The Data Pipeline
- Identify which fields in a runs.jsonl entry map to SFT training examples, DPO preference pairs, and reward model data
- Explain the two sources of DPO preference pairs (cross-run pairs and wiggum-revision pairs) and why each represents a valid preference signal
- Trace how hf_export.py transforms runs.jsonl into HuggingFace-ready datasets and describe the quality filter applied to each dataset type
runs.jsonl as Training Data Source
Every harness run is a labeled example. The task string is the input. The final output (after Wiggum verification) is the generated text. The Wiggum score is the quality label. The revision history is a preference signal.

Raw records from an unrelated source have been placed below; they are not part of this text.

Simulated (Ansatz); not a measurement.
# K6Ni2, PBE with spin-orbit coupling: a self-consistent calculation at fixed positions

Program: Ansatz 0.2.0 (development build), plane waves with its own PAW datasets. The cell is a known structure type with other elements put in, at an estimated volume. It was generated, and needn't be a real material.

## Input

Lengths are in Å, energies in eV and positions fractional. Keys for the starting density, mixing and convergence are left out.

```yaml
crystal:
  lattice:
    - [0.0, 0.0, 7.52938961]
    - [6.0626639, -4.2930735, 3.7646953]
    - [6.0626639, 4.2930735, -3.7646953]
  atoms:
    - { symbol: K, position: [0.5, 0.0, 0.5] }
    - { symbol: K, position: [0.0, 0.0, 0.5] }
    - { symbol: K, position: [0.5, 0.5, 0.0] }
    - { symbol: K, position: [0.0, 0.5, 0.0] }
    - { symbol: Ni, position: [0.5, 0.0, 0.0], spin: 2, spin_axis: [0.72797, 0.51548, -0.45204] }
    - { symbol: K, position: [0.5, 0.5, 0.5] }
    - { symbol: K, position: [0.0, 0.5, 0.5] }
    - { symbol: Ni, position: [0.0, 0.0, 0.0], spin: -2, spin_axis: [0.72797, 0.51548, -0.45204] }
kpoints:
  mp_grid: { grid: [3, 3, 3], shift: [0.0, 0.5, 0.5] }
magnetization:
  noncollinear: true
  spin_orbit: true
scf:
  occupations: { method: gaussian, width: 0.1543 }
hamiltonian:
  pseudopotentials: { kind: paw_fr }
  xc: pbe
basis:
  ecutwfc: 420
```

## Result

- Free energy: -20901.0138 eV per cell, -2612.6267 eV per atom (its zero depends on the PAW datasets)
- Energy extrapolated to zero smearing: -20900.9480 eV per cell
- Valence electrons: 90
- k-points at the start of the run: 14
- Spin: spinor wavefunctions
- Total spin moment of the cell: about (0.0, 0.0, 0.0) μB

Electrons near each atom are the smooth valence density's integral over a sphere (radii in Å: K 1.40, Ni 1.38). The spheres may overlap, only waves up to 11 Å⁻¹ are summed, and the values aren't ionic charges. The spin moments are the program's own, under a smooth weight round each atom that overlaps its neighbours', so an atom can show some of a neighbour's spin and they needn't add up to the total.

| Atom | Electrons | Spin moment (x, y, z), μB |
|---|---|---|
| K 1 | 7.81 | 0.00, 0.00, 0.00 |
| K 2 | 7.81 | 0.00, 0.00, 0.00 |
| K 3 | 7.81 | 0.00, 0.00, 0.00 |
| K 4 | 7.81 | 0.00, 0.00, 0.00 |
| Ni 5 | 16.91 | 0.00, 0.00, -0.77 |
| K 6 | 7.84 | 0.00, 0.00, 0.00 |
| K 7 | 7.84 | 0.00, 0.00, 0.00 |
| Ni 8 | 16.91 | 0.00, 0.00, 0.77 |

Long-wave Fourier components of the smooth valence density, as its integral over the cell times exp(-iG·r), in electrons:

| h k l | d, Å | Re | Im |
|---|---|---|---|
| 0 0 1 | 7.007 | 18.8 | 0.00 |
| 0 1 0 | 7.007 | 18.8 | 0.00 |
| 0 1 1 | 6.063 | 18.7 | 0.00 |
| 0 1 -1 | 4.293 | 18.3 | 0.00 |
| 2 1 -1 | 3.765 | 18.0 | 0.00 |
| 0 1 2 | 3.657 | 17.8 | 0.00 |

The data pipeline converts runs.jsonl into four HuggingFace-ready dataset formats, each suited to a different training objective.
Dataset Types
SFT (Supervised Fine-Tuning)
High-quality runs as instruction-following examples:
# Format: {prompt, completion} pairs
{
"prompt": "<system>...synthesis instruction...</system>\n<user>" + task + "</user>",
"completion": final_output
}
Quality filter: final_score >= sft_min_score (default 8.0). Only PASS runs with strong Wiggum scores are used — SFT on mediocre examples degrades the model.
Typical SFT dataset size: ~300–500 examples after applying the quality filter to 1,500 runs.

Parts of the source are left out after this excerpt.